I hadn’t expected Esquire Townhouse to be quite so glamorous. Put it this way: having travelled there directly from work, enduring an unusually long tube journey, I was taken aback to be confronted by a gaggle of glamorous 20-somethings wafting around in cocktail dresses and sipping bellinis.
Clearly, I hadn’t got the memo. Never one to shirk a challenge, however, I steeled myself and headed up the stairs of 10 Carlton Place, ready to listen to one of the UK’s highest-profile MPs discuss his life and career to date. Labour MP for Streatham since 2010, made Shadow Business Secretary aged 34 and now the driving force behind the People’s Vote Campaign: it’s fair to say that, for Chuka Umunna, life is never dull.
And yet, he told us, he never expected to enter politics. Growing up, there were only four MPs of colour in the UK and it was a chance encounter in 1997 with the recently-sacked Chancellor of the Exchequer, Norman Lamont, at a sixth form conference in Westminster, that made Umunna think differently. Chuka was 18 years old when he took Lamont to task over taxes, youth unemployment and the Conservative Party’s policy of shackling pregnant female prisoners during labour. Given a standing ovation by the 2,500-strong audience, this was the moment he realised he could hold his own during a political argument.
Umunna’s desire to protect the underdog is undeniable and yet, as interviewer Tim Lewis pointed out, after a sparkling start to his political career which later saw Umunna close in on the Labour leadership, he has recently become something of a divisive figure – to those on the right AND on the left. Despite having one of the biggest majorities in the country, Umunna is regularly attacked by his own party for being posh, too right-wing – and a Remainer.
It’s only three weeks since Len McCluskey, General Secretary of Unite, made a deeply personal attack on Umunna at Labour’s 2018 Conference, criticising his public school education and telling him to “get behind the country that made you”. “Hmm. I think it was my parents who made me, actually”, was Umunna’s measured response tonight, going on to say that he found McCluskey’s attempt to bully him into stopping talking about racism and bribery, against a backdrop of anti-Semitism, ill-considered.
It’s interesting that his own party describe Umunna as “privileged”, much of this stemming from the fact that his father was a successful business man. The reality, of course, is different: yes, Chuka’s father did well for himself, but through sheer hard graft, having arrived in Britain during the 1960s with very little money. He found success in this country – but died tragically young; Umunna was still a child and the family left in straitened circumstances.
Umunna describes that period as “difficult”, but says it left him with a strong work ethic, with his family taking on as many jobs as possible to stay afloat financially. Having experienced hard times himself as an adolescent, he takes a keen interest in young people and the kind of future we are offering them: “I love their ambition and sense of the possible”, he told us – and he admits that in some ways they are very fortunate, blessed with opportunities that past generations never had.
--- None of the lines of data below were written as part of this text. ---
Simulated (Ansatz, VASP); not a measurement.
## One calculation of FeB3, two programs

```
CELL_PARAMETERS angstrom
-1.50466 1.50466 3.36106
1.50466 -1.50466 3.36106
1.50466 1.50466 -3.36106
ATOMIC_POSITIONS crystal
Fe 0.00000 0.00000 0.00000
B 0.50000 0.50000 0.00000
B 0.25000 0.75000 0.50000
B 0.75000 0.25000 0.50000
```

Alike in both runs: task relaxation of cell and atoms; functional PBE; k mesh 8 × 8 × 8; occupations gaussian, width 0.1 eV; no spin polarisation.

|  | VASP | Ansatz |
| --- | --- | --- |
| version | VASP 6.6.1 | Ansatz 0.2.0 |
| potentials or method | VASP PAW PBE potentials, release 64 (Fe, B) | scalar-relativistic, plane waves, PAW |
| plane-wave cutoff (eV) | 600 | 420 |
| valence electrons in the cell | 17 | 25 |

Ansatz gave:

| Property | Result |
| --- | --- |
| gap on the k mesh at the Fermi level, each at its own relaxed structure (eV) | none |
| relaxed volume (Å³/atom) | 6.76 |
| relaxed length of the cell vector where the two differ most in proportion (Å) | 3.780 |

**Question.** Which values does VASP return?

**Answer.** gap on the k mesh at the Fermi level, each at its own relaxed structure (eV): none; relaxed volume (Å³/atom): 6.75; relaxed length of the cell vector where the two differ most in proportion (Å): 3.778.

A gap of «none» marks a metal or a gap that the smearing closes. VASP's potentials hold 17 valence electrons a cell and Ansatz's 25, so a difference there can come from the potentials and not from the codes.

That said, Umunna is conscious that globalisation, whilst bringing many benefits, has led to increased competition. We must provide a platform for our young people, he believes – and it’s essential that we invest “wholeheartedly” in our education system and provide seed funding for investment in new ideas, so that we can compete with the likes of China and India.
Something I really liked about Chuka Umunna – and which surprised me, to an extent (just goes to show how cynical we’ve become about our politicians) was his evident passion for the work he does as an MP and his desire to make a difference. That passion is currently manifesting itself through his opposition to Brexit and Umunna spoke, eloquently, of how “personal” this cause is to him. “I’m one quarter Irish”, he told us: “My sister is married to a Dane, one of my aunts is French and I have Spanish relatives. How can Brexit not be personal to me – or to my community?” His frustration at the Labour party’s inability to effectively strategise over Brexit is palpable.
He certainly isn’t a Corbynista. Describing himself as “centre-left”, Umunna professed himself as embarrassed by the “Jeremy Corbyn” chants at the Conference. It’s the ballot box that will determine Corbyn’s success, he says – not his “cult following”.
He does, however, admire the Mayor of London, Sadiq Khan – whose policies he agrees with, whilst sympathising over the challenge of being tasked with reducing youth violence while your police force is steadily reduced. He has also been impressed by Pierre Trudeau and Emmanuel Macron: some of the latter’s policies are unpopular but will, Umunna believes, become recognised as “ground-breaking”.
Although Brexit has proved all-consuming recently, a number of other issues remain close to Umunna’s heart. Technology, for all the benefits and opportunities it has brought, has had unforeseen consequences on workers in their 50s and 60s. Not yet old enough to retire, they are finding that they no longer have the right skills to do the kinds of jobs in which they are needed – and are being left behind.
Like most of us, he is concerned about Britain’s ageing population and the inability of our Westminster politicians to achieve a cross-party consensus on how to address an issue that is not going away. The NHS, too, remains a concern: how do we sustain it when virtually no-one-is prepared to pay more tax? Umunna is in favour of implementing an NHS-specific tax; transparent in nature, voters would understand exactly what their money is going towards.
In 2015, Umunna came very close to throwing his hat in to the leadership ring. What stopped him, he told us, was the wholly–unanticipated level of attention that his extended family received from the press – including his future father-in-law, who was door-stepped by paparazzi before Chuka had even met him. He was also dismayed by feedback from fellow Labour MPs who told him, bluntly, that they didn’t think their “white, working-class constituents” would be prepared to vote for a black Prime Minister. This, as you can imagine, drew gasps from the audience: how does such an attitude prevail in the 21st century?
Mind you, I don’t think Chuka Umunna has completely given up on the leadership idea. Now may not be the right time for him, with Brexit occupying all his waking hours, but the man who insists that he is not a “political lifer” admitted, during the audience Q&A, that he will “never rule anything out”. He balanced that by saying that you have to judge how long people will want you around – but the determined glint in his eye made me think that, however Brexit plays out, there is plenty more to come for this self-confessed optimist.
We could use people like this in the US. There are far too few eloquent voices representing the “centre-left” these days.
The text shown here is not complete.